Quote:
Originally Posted by PokerPlayer66
Standard deviation is basically opinion since not all information is known.
In the case of AA, you just compare it to all possible hands preflop and you know you're the favourite no matter what.
Standard deviation is just a random formula invented to tell us what the guy who invented the formula thinks is a reasonable distribution of results. No, I don't have a PhD in statistics and work with numbers all day, but then again I'm guessing not many people in this forum do either. Common sense tells us though that anyone can write a formula and say this shows what is reasonable. Why is that specific formula correct? Why couldn't we use a different one? We could, evidently. It's just become convention to use standard deviation instead.
It's clearly nothing at all like equity calculations, where all possible outcomes are known in advance and can be calculated.
On all-in's, all information IS known. With two people all-in preflop, there are 4 cards known and 48 cards unknown. That's exactly 1,712,304 combinations for how the board will run out. It's EXACTLY known how many of those combinations you will win and how many the other guy will win.

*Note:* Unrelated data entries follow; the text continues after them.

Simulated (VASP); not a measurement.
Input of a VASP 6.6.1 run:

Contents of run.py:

Once you know that exact probability, let's say you run 100 hands with the same exact probability. The math changes a bit because probability is usually slightly different each time, but that doesn't really change the concept. Out of those 100 hands with probability of, say, 60% that you win, it is mathematically PROVEN that the distribution approaches the normal distribution.
If you flipped a coin 100 times, you would not expect expect exactly 50 heads. The chance of that happening is only 8% ((100 chose 50)*(0.5)^50*(0.5)^50 if you want the gory details). This 8% is a mathematical fact with the binomial distribution. But how likely is, say, being worse than 60 heads? Well, it's a mathematical fact that the distribution of the number of heads approaches the normal distribution.
The formula for the standard deviation is somewhat arbitrary. The variance is the sum of (x-mean)^2/n and the SD is the square root. Why not the absolute value instead of the square? It is arbitrary, but the important thing is that the standard deviation, as defined, is part of the definition of the normal distribution. It is a mathematical fact that the binomial distribution approaches the normal distribution, with the same standard deviation. The binomial distribution gives the same result without using standard deviation at all, it is just more complicated math.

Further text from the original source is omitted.